The Only Actor To Win Two Oscars For The Same Performance

If there's one thing the Oscars love, it's a big moment. The envelopes containing the winners of the most prestigious film awards in Hollywood may be sealed, but that doesn't stop the powers-that-be behind each year's Oscars telecast from setting the night up for maximum surprise, drama, and inspiration. It doesn't always work, like when, at the 93rd Oscars, the categories were rearranged so the telecast could end with Chadwick Boseman's posthumous Best Actor win (or so many presumed, although producer Stephen Soderbergh denied this). Except Boseman didn't win, and category winner Anthony Hopkins wasn't at the ceremony, so the seemingly pre-planned big finish turned out to be an awkward dud.

Now and again, though, the Academy's penchant for trying to plan around potential wins results in some happy accidents. Such was the case in 1947, when Harold Russell made history as the first non-professional actor to win an Oscar — and the only actor to ever take home two statuettes for the same role — for his turn in "The Best Years of Our Lives" (per The Guardian).

Russell's casting in William Wyler's post-war drama, itself that year's Best Picture Oscar winner, was an early case of a disabled actor playing a disabled role, as the young World War II veteran lost both hands during a training accident. His on-screen character, Homer Parrish, was a star athlete who had also had both hands amputated during the war, and who feared his relationship with his fiancee would be ruined by the metal hooks he'd been given in their place.
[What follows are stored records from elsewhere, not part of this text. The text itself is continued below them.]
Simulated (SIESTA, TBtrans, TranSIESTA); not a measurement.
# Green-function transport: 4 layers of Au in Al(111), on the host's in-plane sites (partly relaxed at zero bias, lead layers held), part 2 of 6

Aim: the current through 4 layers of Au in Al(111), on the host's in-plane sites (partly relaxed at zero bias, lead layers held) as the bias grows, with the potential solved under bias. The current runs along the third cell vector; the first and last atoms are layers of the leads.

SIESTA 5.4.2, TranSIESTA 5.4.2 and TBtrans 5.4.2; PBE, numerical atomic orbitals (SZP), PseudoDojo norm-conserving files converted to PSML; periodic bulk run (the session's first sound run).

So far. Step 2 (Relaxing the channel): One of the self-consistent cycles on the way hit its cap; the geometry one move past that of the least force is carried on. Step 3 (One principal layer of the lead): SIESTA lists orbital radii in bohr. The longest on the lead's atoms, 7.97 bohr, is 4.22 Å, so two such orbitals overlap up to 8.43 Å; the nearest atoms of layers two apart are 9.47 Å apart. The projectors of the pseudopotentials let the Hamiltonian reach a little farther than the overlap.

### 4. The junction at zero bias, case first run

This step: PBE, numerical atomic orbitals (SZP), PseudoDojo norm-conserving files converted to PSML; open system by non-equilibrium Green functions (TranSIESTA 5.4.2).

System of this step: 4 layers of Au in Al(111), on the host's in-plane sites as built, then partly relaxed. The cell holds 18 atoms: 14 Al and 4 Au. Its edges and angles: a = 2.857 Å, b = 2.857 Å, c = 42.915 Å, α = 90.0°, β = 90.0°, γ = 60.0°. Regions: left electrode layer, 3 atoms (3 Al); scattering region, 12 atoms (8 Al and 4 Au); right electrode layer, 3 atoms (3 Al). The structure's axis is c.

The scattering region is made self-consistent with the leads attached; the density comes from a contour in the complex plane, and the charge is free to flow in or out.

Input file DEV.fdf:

Harold Russell won an honorary award in 1947

"The Best Years of Our Lives" is often regarded as one of the most sensitively told on-screen portrayals of PTSD and the after-effects of war in America. It earned a then-staggering amount of money at the box office and nearly swept the Oscars, winning seven of the eight categories for which it was nominated. Journalist Kristen Lopez, whose work focuses on disability on screen, once called the movie "one of the best portrayals of disability I can recommend." When the Library of Congress began adding the most culturally and historically important American movies ever made to its archive in the late '80s, "The Best Years of Our Lives" was one of the very first batch chosen.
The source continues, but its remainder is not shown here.